If there was ever a television market in CEE keen to make up for lost time, it has to be Serbia.
This week’s Belgrade Business Breakfast, organised jointly by Broadband TV News and Telenor Satellite Broadcasting (TSB), provided a good general overview of the Serbian marketplace.
One of the first points it brought to our attention was that two of Serbia’s leading companies – Serbia Broadband (SBB) and Telekom Srbija – are in fact also increasingly important regional players. While the former distributes the DTH service TotalTV in Slovenia, the latter has fixed and mobile interests in both Montenegro and Bosnia & Herzegovina.
However, the emphasis at the Business Breakfast was certainly on matters local. IPTV, one of the main topics of debate, is a relative newcomer in Serbia, with Telekom Srbija having launched a trial service in mid-October, ahead of a full debut next month. Yet while the telco’s plans for its Open IPTV platform are highly ambitious, success is far from guaranteed.
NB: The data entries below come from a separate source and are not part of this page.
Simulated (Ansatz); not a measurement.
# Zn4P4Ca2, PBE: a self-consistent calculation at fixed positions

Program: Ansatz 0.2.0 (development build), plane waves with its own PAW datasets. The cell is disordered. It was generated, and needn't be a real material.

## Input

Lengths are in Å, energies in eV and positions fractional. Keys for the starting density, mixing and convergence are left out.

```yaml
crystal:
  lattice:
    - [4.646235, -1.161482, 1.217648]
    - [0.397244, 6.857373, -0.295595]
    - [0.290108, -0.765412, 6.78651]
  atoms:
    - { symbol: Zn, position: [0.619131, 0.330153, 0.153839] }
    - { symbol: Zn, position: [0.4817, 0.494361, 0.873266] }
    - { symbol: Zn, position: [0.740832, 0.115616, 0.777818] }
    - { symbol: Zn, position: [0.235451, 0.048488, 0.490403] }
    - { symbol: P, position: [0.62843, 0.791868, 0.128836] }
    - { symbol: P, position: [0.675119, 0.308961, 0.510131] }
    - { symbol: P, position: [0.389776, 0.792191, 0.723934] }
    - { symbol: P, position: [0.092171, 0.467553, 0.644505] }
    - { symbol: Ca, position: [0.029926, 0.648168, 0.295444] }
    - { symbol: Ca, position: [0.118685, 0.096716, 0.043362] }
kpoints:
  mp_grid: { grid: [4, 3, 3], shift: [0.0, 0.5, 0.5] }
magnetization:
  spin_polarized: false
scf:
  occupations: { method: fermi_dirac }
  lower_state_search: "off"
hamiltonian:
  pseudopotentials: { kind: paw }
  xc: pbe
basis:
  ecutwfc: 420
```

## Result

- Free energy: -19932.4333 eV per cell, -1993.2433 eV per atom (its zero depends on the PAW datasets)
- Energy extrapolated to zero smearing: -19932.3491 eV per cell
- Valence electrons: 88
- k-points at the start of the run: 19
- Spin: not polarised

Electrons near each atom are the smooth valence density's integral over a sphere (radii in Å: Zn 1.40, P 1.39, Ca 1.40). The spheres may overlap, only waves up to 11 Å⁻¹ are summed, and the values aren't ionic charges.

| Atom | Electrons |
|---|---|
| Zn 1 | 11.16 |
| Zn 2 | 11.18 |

Indeed, predicting how IPTV will perform in any given market is no easy matter. Who, for instance, would have expected Russia, the Czech Republic and Slovenia to emerge as CEE’s leading markets and Poland and Hungary to fail abjectly? There are certainly lessons to be learnt by the incumbent Serbian telco from other markets, and in particular former Yugoslav countries such as Slovenia and Croatia.
The transition to digital broadcasting is meanwhile very much in its early stages in Serbia. However, according to Milan Jankovic, the executive director of the Republic Telecommunications Agency (RATEL), one of the main regulatory bodies, a strategy should finally be in place in the next two to three months. There certainly seems a desire by all parties concerned to fix the ASO date much sooner than the currently quoted 2015.
In the meantime, the public broadcaster RTS is making all the running, undertaking DTT trials and now also launching a thematic digital channel.
While Serbia boasts a large cable market – according to RATEL, the total number of homes receiving services stood at 671,000 in 2007 – growth in the DTH sector appears to be slowing. Even so, Marcel Popa, the general manager of Digi Sat SRB, predicted that Digi TV, which competes head-to-head with SBB’s TotalTV, would end this year with 100,000 subscribers.
Serbia is clearly a market to watch, and despite the global economic crisis can look forward to a promising future.